By now it’s well clear to members of the natural gas industry that liquefied natural gas (LNG) is writing the next chapter in the industry’s evolution. The gas business has come a long way from the days of pipeline take-or-pay contracts and the moratorium on gas-fired power generation. It remains to be seen, though, how far “back to the future” LNG might take the industry.

For instance, long-term contracts are back in vogue, at least in some quarters. Developers of LNG regasification facilities need them in order to lock up financing for their mega projects. Building an LNG supply chain is an expensive proposition, and one piece won’t work without the others. Many believe it’s only the province of major producers and national oil companies with their global upstream presence and giant balance sheets.

Large industrial consumers and local distribution companies — who previously relied on a robust marketing and trading services sector for supply and risk management — are now being called upon step up to long-term contracts to support LNG as well as pipeline and storage infrastructure development. At least some state regulators have come around to encouraging longer term supply contracts. The National Association of Regulatory Utility Commissioners (NARUC) in November adopted a resolution to “…encourage gas utilities to develop long-term strategies for capacity and supply contracts to access new and expanded natural gas and LNG supply sources… and consider pre-approval of long-term contracts.”

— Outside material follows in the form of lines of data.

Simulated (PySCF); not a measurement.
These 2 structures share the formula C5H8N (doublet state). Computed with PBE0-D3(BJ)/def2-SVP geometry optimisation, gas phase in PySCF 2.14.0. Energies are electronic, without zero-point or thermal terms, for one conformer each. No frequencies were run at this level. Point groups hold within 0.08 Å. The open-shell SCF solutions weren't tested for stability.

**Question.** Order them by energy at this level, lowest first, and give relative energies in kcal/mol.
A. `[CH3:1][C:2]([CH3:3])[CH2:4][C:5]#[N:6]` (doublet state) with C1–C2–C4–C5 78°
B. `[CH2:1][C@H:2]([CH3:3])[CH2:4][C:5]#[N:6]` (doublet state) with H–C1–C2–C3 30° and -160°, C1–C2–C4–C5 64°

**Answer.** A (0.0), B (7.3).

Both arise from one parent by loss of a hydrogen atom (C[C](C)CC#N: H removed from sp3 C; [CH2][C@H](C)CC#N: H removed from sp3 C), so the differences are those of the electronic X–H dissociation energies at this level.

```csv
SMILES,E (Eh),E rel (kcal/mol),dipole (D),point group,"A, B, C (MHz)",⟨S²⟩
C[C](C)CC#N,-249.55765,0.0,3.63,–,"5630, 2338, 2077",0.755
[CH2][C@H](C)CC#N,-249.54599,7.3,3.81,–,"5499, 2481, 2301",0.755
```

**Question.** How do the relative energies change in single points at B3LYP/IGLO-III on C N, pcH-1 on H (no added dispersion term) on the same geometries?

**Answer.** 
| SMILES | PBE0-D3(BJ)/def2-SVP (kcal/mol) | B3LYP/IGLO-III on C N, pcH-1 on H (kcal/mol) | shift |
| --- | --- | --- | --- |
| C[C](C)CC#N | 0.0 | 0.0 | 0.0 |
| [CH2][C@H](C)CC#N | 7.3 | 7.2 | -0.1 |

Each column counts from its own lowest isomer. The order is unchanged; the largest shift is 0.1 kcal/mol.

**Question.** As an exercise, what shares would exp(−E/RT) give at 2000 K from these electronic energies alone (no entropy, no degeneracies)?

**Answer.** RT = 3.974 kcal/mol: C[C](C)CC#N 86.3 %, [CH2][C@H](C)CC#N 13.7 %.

That’s obviously a step toward more long-term contracts, but it’s not a leap. It still is up to individual state regulatory bodies to decide how much contracting freedom LDCs should have on the front-end and how much scrutiny they should be subject to after the fact. National oil companies historically have sold supply to governments or government-backed monopoly utilities under long-term (20-year) contracts at an index price. The U.S. gas market is more robust, and LDCs don’t buy gas that way.

“The international sellers of LNG don’t understand the U.S. regulatory structure, and they don’t understand why an LDC isn’t excited about buying a 20-year contract at index,” says Larry Bickle, a managing director at Haddington Ventures, a financial backer of gas storage and LNG regasification, among other projects (see related story). “They don’t understand that all they have is downside risk in that.”

How this evolves remains to be seen. Whether and what intermediaries — the majors, the banks, a new breed of marketer — make a business of interfacing demand and supply also is evolving. It’s turning out that LNG might not be the panacea for North American gas supply woes that many thought it would become.

Right now there is predicted to be a shortage of upstream liquefaction capacity (see related story). Without ample liquefaction, building regasification is like laying pipe to a dry hole. Even with substantial development, LNG will account for a relatively small portion of U.S. supply. But it’s supply that’s procured in a world market where the UK, continental Europe and Asia (Japan now, China soon) all are vying for cargoes.

LNG purchase-sale agreements already contain cargo destination flexibility. That is to say LNG on the water increasingly follows the best price. Sometimes that’s in the States, other times not.

Kathleen Eisbrenner, president of Excelerate Energy LLC, says she has done several deals that prove the emerging global dynamics of the LNG marketplace. “We’ll end the year having lifted seven cargoes from four different countries representing the Pacific, the Mediterranean and the Caribbean basins. We will have delivered to at least four different terminals.”

Eisbrenner recounts how Excelerate bid on and lost a Nigerian LNG cargo but contracted one of its tankers to winning bidder Total to deliver the cargo to the Asian market. That didn’t happen because the Asian order was backfilled by an Omani cargo, and Excelerate’s tanker was redirected to Iberia. But the Iberian order was backfilled by a cargo from Algeria. “Henry Hub prices raced up, and they [Total] exercised their option to sell to [Excelerate] at Gulf Gateway [deepwater port off the Louisiana coast]. We came to Gulf Gateway and discharged during Hurricane Katrina. And to me that’s a great example of the globally volatile markets at work. There is definitely flexibility and fungibility in the system as evidenced by that.”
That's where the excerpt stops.